- Developer Millcraft Investments provided more information last week about the Esplanade, its planned $700 million, 15-acre mixed-use development on the Ohio River in Pittsburgh, Pennsylvania.
- In an update for the board of the Urban Redevelopment Authority, Millcraft Chief Financial Officer Brian Walker, according to the Pittsburgh Business Times, said the 1.8 million-square-foot project would feature a Ferris wheel and a 2.5-acre man-made lake by Chile-based Crystal Lagoons. The lagoon will be surrounded by four towers along with a full-service hotel, 209-unit condo building, 330-unit apartment building and a 300,000-square-foot office building. Each building will stand 200 feet tall. The development will also include 150,000 square feet of retail, a 90,000-square-foot “first-day experiential adventure center” as well as a public pier and marina. The apartment building will also include affordable units.
- The project site includes two parcels currently owned by the city. The Urban Redevelopment Authority board granted Millcraft an extension to buy the property as long as Esplanade officials adhere to certain conditions, such as meeting with local organizations about the project. The Esplanade is expected to generate a one-time, $60 million tax-and-fee benefit for the city, $30 million a year in economic benefits and 800 construction jobs. Construction should start next year and wrap up in 2023. Millcraft already has hired the joint venture of Yates Construction, based in Mississippi, and local contractor Massaro Corp. to perform preconstruction services.
Developers are including features like the Crystal Lagoons lagoon and Ferris wheel in their projects in order to attract a wide variety of potential residents and commercial tenants, as well as visitor traffic.
A Crystal Lagoon opened this year in the Epperson Ranch subdivision in Wesley Chapel, Florida, which is in the Tampa metro area. The project was slated to be the first Crystal Lagoons project in the U.S., but permitting issues kept the lake closed for use until this month. According to a report from The Tampa Bay Times, the 7.5-acre water feature is the length of six football fields and takes 16 million gallons of water to fill. It took crews months to fill the lagoon because they were limited to pumping 250,000 gallons a day during off-peak water use.

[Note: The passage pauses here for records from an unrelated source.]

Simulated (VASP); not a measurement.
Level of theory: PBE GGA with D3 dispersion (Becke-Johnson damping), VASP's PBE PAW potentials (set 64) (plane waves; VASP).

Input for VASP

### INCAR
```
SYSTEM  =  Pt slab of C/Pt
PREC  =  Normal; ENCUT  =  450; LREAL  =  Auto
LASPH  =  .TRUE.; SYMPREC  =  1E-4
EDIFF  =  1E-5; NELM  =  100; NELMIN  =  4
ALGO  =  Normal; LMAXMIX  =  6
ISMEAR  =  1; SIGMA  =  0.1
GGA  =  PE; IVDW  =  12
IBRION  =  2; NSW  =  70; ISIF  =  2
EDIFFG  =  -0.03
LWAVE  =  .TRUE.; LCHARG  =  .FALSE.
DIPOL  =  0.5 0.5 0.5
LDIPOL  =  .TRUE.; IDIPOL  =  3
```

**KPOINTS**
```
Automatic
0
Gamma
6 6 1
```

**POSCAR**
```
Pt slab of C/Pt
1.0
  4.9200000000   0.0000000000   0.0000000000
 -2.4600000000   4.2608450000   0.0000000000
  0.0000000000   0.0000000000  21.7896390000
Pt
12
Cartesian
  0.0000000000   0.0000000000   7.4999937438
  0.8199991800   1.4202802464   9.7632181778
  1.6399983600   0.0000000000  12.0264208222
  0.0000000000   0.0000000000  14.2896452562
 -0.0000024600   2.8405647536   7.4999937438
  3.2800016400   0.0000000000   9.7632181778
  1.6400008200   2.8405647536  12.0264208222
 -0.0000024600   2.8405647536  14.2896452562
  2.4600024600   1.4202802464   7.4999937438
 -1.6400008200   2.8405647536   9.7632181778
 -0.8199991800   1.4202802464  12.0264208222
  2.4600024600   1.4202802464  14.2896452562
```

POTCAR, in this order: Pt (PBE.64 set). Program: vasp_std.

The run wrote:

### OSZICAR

Rowlett, Texas, officials were caught off guard this summer when new developers of the planned $1 billion Bayside project decided to eliminate the Crystal Lagoons feature. The development team said the lagoon would not attract business tenants, which were needed to lease the 1.7 million square feet of available office space, and opted for Texas-specific natural elements instead. City planners, in fact, were so rattled at this and other significant deviations from the original proposal that they rejected the entire Bayside plan in September. Developers and the city are now working on a revised strategy for the project.